Thanks for making it clear, Henry, that this part of translation is not just "frosting on the cake".
I note that the "14 literary critics" are in fact 14 "Literary Critics and Other Consultants", and they apparently include all who have worked in any of those capacities from 1965 to the present, ove 40 years. I don't know where you get the suggestion that NIV came from one of your "bad, big 100 person committees"; this same web page makes it clear that the translation committee consisted of 15 people. I agree that they haven't produced a translation with a high literary quality. But that was probably not their intention.
I am glad to see from you at least some faint praise of TNIV!
I can agree that "most modern bible scholars don't know how to write". But I do wonder if you are using any kind of objective criteria in your claims that Tyndale and KJV are literarily much superior. Could this in fact be simply because KJV, and Shakespeare, have for generations been presented as and presupposed to be the pinnacles of English literary quality, to the extent that they have now become so more or less by definition, at least the definition that you and others hold to? The problem is that the majority of the current generation, to the extent that they have any criteria of literary excellence, have very different ones, ones which are by no means so favourable to KJV and opposed to the kind of style found in NIV.
Wayne and Henry, I agree with you about the importance of teamwork. This implies that literary stylists need to be part of the translation team and working with the translators from the start, not, as alleged about NIV, to be brought in as a final stage after the translators have largely completed their work. I think that's what you mean, but I wanted to make the point explicitly.

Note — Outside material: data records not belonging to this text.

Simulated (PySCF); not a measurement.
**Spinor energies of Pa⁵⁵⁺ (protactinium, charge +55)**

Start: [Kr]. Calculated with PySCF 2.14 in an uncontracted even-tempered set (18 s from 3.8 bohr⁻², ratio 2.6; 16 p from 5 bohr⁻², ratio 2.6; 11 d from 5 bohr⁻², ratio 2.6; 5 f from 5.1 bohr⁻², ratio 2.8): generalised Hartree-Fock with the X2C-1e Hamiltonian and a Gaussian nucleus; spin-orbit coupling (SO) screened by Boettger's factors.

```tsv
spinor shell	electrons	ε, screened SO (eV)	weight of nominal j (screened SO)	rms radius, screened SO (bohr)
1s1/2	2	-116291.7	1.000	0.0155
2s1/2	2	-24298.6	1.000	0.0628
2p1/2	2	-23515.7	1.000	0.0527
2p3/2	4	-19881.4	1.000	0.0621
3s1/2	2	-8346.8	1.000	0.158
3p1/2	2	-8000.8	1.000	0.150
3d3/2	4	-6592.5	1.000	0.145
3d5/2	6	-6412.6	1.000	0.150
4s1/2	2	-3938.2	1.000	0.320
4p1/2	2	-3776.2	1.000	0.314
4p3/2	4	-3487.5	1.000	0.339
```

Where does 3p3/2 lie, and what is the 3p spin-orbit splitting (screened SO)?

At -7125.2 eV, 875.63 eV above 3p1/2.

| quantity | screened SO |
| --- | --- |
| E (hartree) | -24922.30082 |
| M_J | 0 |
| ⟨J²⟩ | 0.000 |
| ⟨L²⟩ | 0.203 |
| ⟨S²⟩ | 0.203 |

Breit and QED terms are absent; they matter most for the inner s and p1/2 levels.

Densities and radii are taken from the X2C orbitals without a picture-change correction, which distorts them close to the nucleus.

In the Nyungwe translation project there is a review stage in which the translation leaves the translators and is looked at by church representatives. Most of what they do is making sure it "sounds good." It is a helpful step because translators are often too close to the source text and their own version of it and thus have difficulty objectively evaluating their work. The suggestions always return to the translators for them to implement depending on their appropriateness. But the responsibility for changes rests ultimately on the translators. I can't imagine a translation project where "stylists" could come in after the translators have done all the hard work and just change things on a whim.
Sometimes a single "stylist" is used in African translations but given the emphasis on collaboration in Africa that doesn't happen often.
Matthew, you wrote:
Good heavens! Did you actually graduate from any type of higher education school? That quote is appalling. Any of my professors would have written in nice big red letters on my paper "Your source and you appear to differ as to the meaning of these words!" Sarcasm by a professor is never good when writing grades on your paper. Ouch! Observe quotes carefully, or at least spare us worry by quoting far less often.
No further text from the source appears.